The Post reported {front page, Dec. 17} that 33 leading economists from the United States and other countries warn that a depression can be avoided only if huge trade imbalances are corrected. These economists are convinced that "leaving it to the market will lead to disaster," and they especially want the United States to consume less and export more goods to Europe and Asia.

Calls for reductions in consumer demand and consumption (the goal is a 1 percent to 1.5 percent reduction) are familiar code language for lower wages (undersell competitors by reducing prices) and cutbacks in such transfer payments as welfare and Social Security benefits. Quite in character, the economists warn against protectionism. Their proposals are awash in ironies.

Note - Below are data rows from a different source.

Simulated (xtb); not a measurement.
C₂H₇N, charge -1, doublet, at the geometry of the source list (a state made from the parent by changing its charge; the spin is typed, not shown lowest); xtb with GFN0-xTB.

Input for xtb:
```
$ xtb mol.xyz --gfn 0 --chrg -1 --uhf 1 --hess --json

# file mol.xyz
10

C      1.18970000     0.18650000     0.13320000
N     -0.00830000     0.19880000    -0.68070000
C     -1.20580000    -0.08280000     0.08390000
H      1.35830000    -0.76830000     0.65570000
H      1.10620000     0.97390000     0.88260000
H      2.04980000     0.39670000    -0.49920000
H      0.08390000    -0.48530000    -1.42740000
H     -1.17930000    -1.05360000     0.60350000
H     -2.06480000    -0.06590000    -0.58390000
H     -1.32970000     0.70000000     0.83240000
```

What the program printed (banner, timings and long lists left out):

They refuse to use such words as "regulation," but they have specific forms of indirect market regulation in mind, and concrete objectives as well. Why not adopt the Herbert Hoover/Franklin Roosevelt view of how to prevent or recover from depressions? The countries involved should explicitly join together to "divide the business" in many industries so as to enable producers to make useful long-term plans that will move toward the specified trade balances. This would be far better than a downward wage-price war that would reduce workers to Korea-level wages and guarantee depression.

And, as usual, the economists are big on prescribing that other people reduce their living standards. After all, they could have designed a program to reduce their own consumption.